Thursday, October 2, 2008

Political Economy of Public Policy

Public Policy: Lecture 1

This class provides a broad theoretical introduction on how politics constrains policy-making. It is divided into four broad categories: why political economy matters; why thinking about feasible policies matter; what kind of political institutions best lead to accountability; and how to get from bad institutions to good ones.

Politics and the Public Interest:


The making of public policy is about serving the general good. What policies are in the social interest? A clearly political question: what is good in the context of the people. What's good for the collective: politics is about groups of people determining what they want to do.

Constraints limit the number of policy options that can be feasibly implemented. How do we structure our institutions (the rules, interaction of bureaucracies, and structure of the government) to make the world a better place? To paraphrase Rousseau, the goal of public policy is the attainment of laws and regulations that serve the general will which leads to the general good. The goal of government, therefore, is to promote the general interests of society: which means the aggregate interests of individuals.

The public interest cannot be determined theoretically: context matters because at different times different people think different things about what is important. An underlying assumption of rational choice is that people know what is best for them. People have preferences over options which must be rational in a limited sense. Preferences must be transitory and are dependent on context. Transitivity is important because it is the minimum requirement of rationality: one cannot prefer beef to chicken and chicken to fish but prefer fish to beef.

The problem of imperceptible differences can arise: if you are indifferent to x and y and y and z, then you must be indifferent to x and z, yet eventually a chain of indifference yields some preference . . .

An outcome is in my individual preference if it reflects my interest. Society/social interest is really the collective interest from a group of individual ones.

An example of majority rule: if X gets more votes than Y, then X is preferred to Y. Lets suppose there are three tax rates: low, medium, and high and three voters: poor, middle class, and rich.

Poor's preferences: high, medium, low
Middle Class: medium, high, low
Rich: low, medium, high.

Medium is preferred to high and high to low, and medium to low, therefore, medium wins.

Majority rule can fail to produce coherent preferences:
1. x, y, z
2. y, z, x
3. z, x, y.

X > Y, Z >X, and Y > Z which renders society intransitive as it lacks rational preferences. In this case majority rule fails to identify the collective interest. While a majority may prefer one policy to another, another majority will be found that prefers another policy to the one enacted.

In this example, however, nothing is specified about the rules of the political process: the outcome in the real world will be determined by a game.

Borda Count:

The Borda Count is a crude utilitarian method of assigning points to each alternative based on individual preferences, producing a result that sums up the scores.

X3, Y2, Z1
Y3, Z2, X1
Z3, X2, Y1

In this method, society is indifferent to the outcome as all points added up yield the same result.

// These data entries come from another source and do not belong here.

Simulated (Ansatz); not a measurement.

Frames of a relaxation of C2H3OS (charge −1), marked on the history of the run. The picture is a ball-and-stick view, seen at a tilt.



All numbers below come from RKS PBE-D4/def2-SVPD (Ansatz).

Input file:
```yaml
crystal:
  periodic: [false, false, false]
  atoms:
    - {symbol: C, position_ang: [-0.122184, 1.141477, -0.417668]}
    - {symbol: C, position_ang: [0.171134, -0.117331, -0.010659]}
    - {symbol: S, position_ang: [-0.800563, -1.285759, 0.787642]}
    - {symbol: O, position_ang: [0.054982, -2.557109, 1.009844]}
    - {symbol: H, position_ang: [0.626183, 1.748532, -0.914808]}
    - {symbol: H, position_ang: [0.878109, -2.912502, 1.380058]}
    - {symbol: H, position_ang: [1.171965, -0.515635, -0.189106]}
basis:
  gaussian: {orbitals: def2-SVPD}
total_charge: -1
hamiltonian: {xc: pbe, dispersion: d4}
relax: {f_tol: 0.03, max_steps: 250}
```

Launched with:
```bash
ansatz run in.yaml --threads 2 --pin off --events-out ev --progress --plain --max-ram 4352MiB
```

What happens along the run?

While intuitively appealing, the Borda Count fails to recognize that social preferences are not immune to the adding of irrelevant alternatives: for example:

If two people think X>Y>Z
one person: Y>Z>X
one person: Y>X>Z

where first choice gets 3, second, 1, third 0, y gets 8, x gets 7, and z gets 1

If you add W, then
two people: x>w>y>z
one person: y>z>x>w
one person: w>y>x>z

X gets 6, W gets 5, Y gets 4, and z gets 1. In other words, the group now prefers X to all others, even though they preferred y before. This is aking to saying you prefer chicken to beef, but when fish is added to the mix, you prefer beef to chicken or fish. This is not a good way to figure out preferences. The problem, however, was not the decision-making, but the aggregation method.

In an amendment procedure which the professor moved too quickly through for me to copy all down, a majority might agree X>Y, but the weighting of votes allowed Y to win.

Arrow's Impossibility Theorem:

Arrow assumes that a society with three people, three alternatives, and the capacity to order alternatives in any way they want: there is only one way aggregation rule that will return a transivtive outcome with a unamity of preferences and is sensistive to alternetives: the rule of dictatorship.